Appellate Division of the Supreme Court of New York, Second Department
Feb 13, 2007
37 A.D.3d 520 (N.Y. App. Div. 2007)

Opinion

No. 2006-00168.

February 13, 2007.

In an action to recover damages for personal injuries, the plaintiff appeals from an order of the Supreme Court, Queens County (Grays, J.), dated November 21, 2005, which granted the defendants' separate motions for summary judgment dismissing the complaint insofar as asserted against them on the ground that she did not sustain a serious injury within the meaning of Insurance Law § 5102 (d).

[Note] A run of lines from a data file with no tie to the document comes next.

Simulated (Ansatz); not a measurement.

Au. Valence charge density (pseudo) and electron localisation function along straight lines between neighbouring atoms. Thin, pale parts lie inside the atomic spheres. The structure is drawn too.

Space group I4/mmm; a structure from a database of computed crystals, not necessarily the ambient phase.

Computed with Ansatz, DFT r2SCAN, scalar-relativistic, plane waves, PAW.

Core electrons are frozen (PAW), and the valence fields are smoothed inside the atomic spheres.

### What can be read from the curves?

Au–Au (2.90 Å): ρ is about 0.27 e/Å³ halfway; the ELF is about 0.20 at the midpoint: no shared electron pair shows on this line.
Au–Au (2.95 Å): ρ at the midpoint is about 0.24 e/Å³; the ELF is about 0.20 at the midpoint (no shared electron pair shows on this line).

Friedman, Khafif Sanchez, LLP, Brooklyn, N.Y. (Andrew M. Friedman of counsel), for appellant.

Picciano Scahill, P.C., Westbury, N.Y. (Gilbert J. Hardy and Francis J. Scahill of counsel), for respondent Francina Chapple.

Nicolini, Paradise, Ferretti Sabella, Mineola, N.Y. (Anthony Devito of counsel), for respondent LaShawn Hector.

Before: Miller, J.P., Spolzino, Krausman, Fisher and Dillon, JJ.


Ordered that the order is affirmed, with one bill of costs.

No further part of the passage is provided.